Call for Papers in the Topical Collection: "The role of technology in maintaining daily life in times of war"
Guest editors
- Galit Wellner, Assistant Professor, HIT - Holon Institute of Technology
- Olya Kudina, Associate Professor, TU Delft
Description
This Topical Collection seeks to highlight the role of everyday technologies in helping people maintain a sense of normalcy and humanity during wartime and military conflicts. Despite frequent disruptions like air raid sirens and power outages, people display remarkable resilience in preserving daily routines (Kudina, 2024). While advanced military technologies, such as robots and AI, often dominate academic discourse on wartime, the use of various technologies to support civilian life during conflicts remains understudied.
This Topical Collection aims to explore the role of technologies in maintaining daily life during wars and military conflicts, how people invent new technologies and creatively repurpose existing ones to help support themselves and their social lives. This maintenance of normalcy is not a given, but rather a hard-fought achievement that merits academic attention. The collection emphasizes the importance of situated knowledge, multistability and the constant negotiation required to sustain daily life in conflict zones.
Following Haraway's concept of situated knowledge (1988), the collection seeks contributions that offer diverse specific case studies and empirical evidence to support and complement theoretical analysis. This approach acknowledges that claims about ways of living with technology, especially during conflict, are inherently ethico-political and contestable. By focusing on particular situations and contexts, the collection aims to provide a more comprehensive understanding of human-technology interactions during wartime. At the same time, the solicited contributions should be normatively balanced and refrain from promoting specific political agendas.
With this in mind, we invite the submission of papers focusing on but not restricted to the following questions:
- How do everyday technologies become multistable during war time?
- How do technologies participate in maintaining a sense of normalcy in conflict zones?
- Which new meanings are assigned to military technologies by civilians?
- The ways in which technologies alter everyday civilian practices?
- ...
References
Haraway, D. (1988). “Situated knowledges: The science question in feminism and the privilege of partial perspective.” Feminist Studies, 14(3), pp. 575-599.
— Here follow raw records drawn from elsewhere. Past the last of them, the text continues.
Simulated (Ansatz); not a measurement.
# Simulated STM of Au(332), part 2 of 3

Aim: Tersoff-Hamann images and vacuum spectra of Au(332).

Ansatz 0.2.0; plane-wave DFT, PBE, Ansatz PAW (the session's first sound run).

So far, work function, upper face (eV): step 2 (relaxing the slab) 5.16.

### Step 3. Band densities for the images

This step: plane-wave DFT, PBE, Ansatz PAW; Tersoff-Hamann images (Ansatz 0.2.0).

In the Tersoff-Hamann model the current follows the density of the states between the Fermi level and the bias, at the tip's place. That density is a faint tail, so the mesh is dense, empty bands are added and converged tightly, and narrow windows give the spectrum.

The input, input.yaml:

Kudina, O. (2024). Daily life in times of war: A technological mediation perspective. Journal of Human-Technology Relations, 2(1), 1-8. https://doi.org/10.59490/jhtr.2024.2.7945
Timetable
Deadline for paper submissions: October 1, 2025
Deadline for paper reviews: December 15, 2025
Deadline for submission of revised papers: February 25, 2026
Deadline for reviewing revised papers: April 1, 2026
Accepted papers will be published on a rolling basis as they are accepted.
Submission guidelines: During the submission, please indicate on the first page of the cover letter that your paper is for the topical collection “daily technologies in times of war”.